This is one of the threads I was thinking about where we discussed performance appraisals.
Do performance appraisals and systems thinking sit comfortably together?
Use the advanced search function for the term "performance appraisal" to find others.
Tom Peters is certainly an interesting character. I vaguely recall an interview where he once said the reason his books sold so much better than visionaries like Drucker and Deming was they looked deep into the future and he only looked around the next corner - the theory being that the book buying public weren't worried about the real future, just what was around the next corner.
Another popular writer freely admits his work is deliberately shallow to attract the book buyer - Ken Blanchard.
It is extremely difficult to stick to principle when other folks are out touting quick fixes like Management By Objective, or firing the bottom ten per cent performers and finding ready audiences of folks willing to shoot for the "safe and shallow."
When I decry performance appraisal, it is not the appraisal itself I rail against, but the purpose to which the results are put -
"determine things like pay increase, bonuses etc." rather than plans for making changes to the work environmenbt to increase performance level of ALL workers.
Consider two identical lathes running side by side operated by two different people and running two separate products.
Lathe one is running a proprietary part which no other company makes and it produces a phenomenal profit (after cost of material, labor, wear & tear on the lathe, etc.) of $100,000 per year. The lathe two runs a humdrum commodity part out of extremely tough material which causes increased wear on tooling and machine. Lathe two only generates $20,000 profit per year.

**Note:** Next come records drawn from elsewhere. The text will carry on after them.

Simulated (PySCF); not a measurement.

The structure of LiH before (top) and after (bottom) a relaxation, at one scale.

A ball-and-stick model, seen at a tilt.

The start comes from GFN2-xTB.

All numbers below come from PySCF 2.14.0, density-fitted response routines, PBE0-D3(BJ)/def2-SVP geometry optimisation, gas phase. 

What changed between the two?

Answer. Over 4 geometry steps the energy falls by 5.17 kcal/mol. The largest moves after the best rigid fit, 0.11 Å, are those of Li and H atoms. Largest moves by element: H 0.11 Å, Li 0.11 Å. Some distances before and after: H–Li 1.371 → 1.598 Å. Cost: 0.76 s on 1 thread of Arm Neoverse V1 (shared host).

We do a performance appraisal of employees and find operator of lathe one is happy and smiling and in good control of his machine. Lathe two operator is grumpy because he constantly deals with broken tooling and minor breakdowns on Lathe 2 and spends the bulk of his time struggling to generate product. Facts are facts - Lathe one operator is obviously more successful than Lathe two operator. Does he deserve raise and bonus for luck of the draw which gave him easy part versus Lathe two operator who got the short end of the stick?
(same with salesmen and different territories)
How about the lathes? Do we discard lathe two because it doesn't generate same profit as lathe one?
Ultimately, many of the factors folks ascribe to the worker in assessing performance are really out of the control of the worker. Most folks perpetuate the unfairness by looking at the wrong root targets in assessing performance and attribute poor performance to the ones with the least power to affect the real performance factors.
Folks persist in saying THEY can select the true factors which should be rewarded. I haven't seen a convincing argument yet, but I will keep an open mind.